Wednesday, November 05, 2014

pig's milk

The Aruch haShulchan (Y.D. 115:6) writes that he heard that in America in particular many of the non-Jews are accustomed to drinking pig's milk (rather than milk from a kosher animal like a cow) because pigs are so commonly found.  I was just curious: is there any basis in fact for this being the case in 19th century America, or is this just a story that got passed around?  Anyone know?


  1. Anonymous10:51 AM

    I would also be curious - if it is just a story that got passed around - any theories on how/where/why it originated?

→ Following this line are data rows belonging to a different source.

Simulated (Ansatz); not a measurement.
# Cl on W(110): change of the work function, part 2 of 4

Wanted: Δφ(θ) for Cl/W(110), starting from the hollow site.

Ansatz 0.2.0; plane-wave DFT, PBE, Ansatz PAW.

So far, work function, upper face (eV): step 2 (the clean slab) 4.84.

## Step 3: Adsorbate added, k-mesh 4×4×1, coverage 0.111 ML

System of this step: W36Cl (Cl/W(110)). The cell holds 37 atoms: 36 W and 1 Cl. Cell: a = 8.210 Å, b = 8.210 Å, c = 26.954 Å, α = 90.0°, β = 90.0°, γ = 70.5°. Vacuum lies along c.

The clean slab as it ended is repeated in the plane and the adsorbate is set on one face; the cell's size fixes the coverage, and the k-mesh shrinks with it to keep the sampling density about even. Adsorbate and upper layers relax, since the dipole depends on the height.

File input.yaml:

  2. There is nothing about adulteration of cow's milk with swine milk. In the nineteenth century, there were scandals about mixing in plaster, lead, and calve's brains, but nothing about pigs. From what I've seen at county fairs in Wisconsin and Illinois, the only way to profitably milk a sow is by being a suckling. They're not built like cows, which have udders like the Hindenburg. Margarine, on the other hand, was famously adulterated with all kinds of fat and diced meats from anything that didn't run fast enough. Chocolate also is an attractive opportunity for the unethical, as they found out in Malaysia this year- .

  3. Someone pointed me to this interesting post, and I thought I'd look into it a bit. I did do a bit of preliminary research, and it appears that this isn't the case.

    However, I learned a few interesting points.

    1. In England in the 19th century buttermilk was widely known as "pig's milk." From a cow.

    2. I don't know much about the semantic difference between "buttermilk" and "cream" (I could look it up, but that's not really the point) but it seems to me as the Aruch Hashulchan is talking about cream in this piece, which is close enough to make me take note of the first point.

    3. I saw on Google Books an exceprt from a book called The Day the Chicken Cackled: Reflections on a Life in Pakistan by Bettie Rose Addleton (Indiana, 2006), which says:

    "There were more than a few misconceptions about the West. Now, with a westerner living among them, there was an interest in verifying all they had been told about us. One common rumor was that the milk powder American foreign assistance programs were distributing across Pakistan came from pigs.

    "Do you drink pig's milk?" I was once asked.
    "No," I replied.
    "Then who drink's pig's milk?"
    "Baby pigs," I answered, without hesitation. "Baby pigs drink pig's milk."

    Addleton was talking about her time in Pakistan in 1956. Which isn't the 19th century, but you can see how such a rumor could spread among a population without much direct information about the United States, and which is concerned with pig's milk.

    I'm intrigued by it, and I plan to look a bit more, and perhaps I can find such an assertion in a sefer or other Hebrew source, get an idea of where the idea comes from. Or, of course, confirm the Aruch Hashulchan's information, but from what I could tell, pig's milk was absolutely rare, at best. (I did see that one or two nutritional journals in the 19th century laud it as a potential source of nutrients, but that's info which suggests that no one drank it, let alone that it was so widely drank because of an abundance of pigs; furthermore, then as now, it was cattle and cows which were in abundance in America.)

    1. Hi S, nice to see you are still out there in cyberspace. A lot of the long time bloggers have called it quits by now. Hope all is well.
      I'm amazed at the collection of sources you've pulled together!

  4. Interestingly two people came over to me tonight and told me that they believed this entirely possible and both told me that they know that ad hayom in certain regions farmers will not hesitate to drink pig's milk or whatever other milk comes to hand. Now, that doesn't necessarily mean that the practice would have been widespread outside rural areas, so I don't know.



  7. Replies
    1. yes. so what kind of tamei animal were chazal worried about people milking?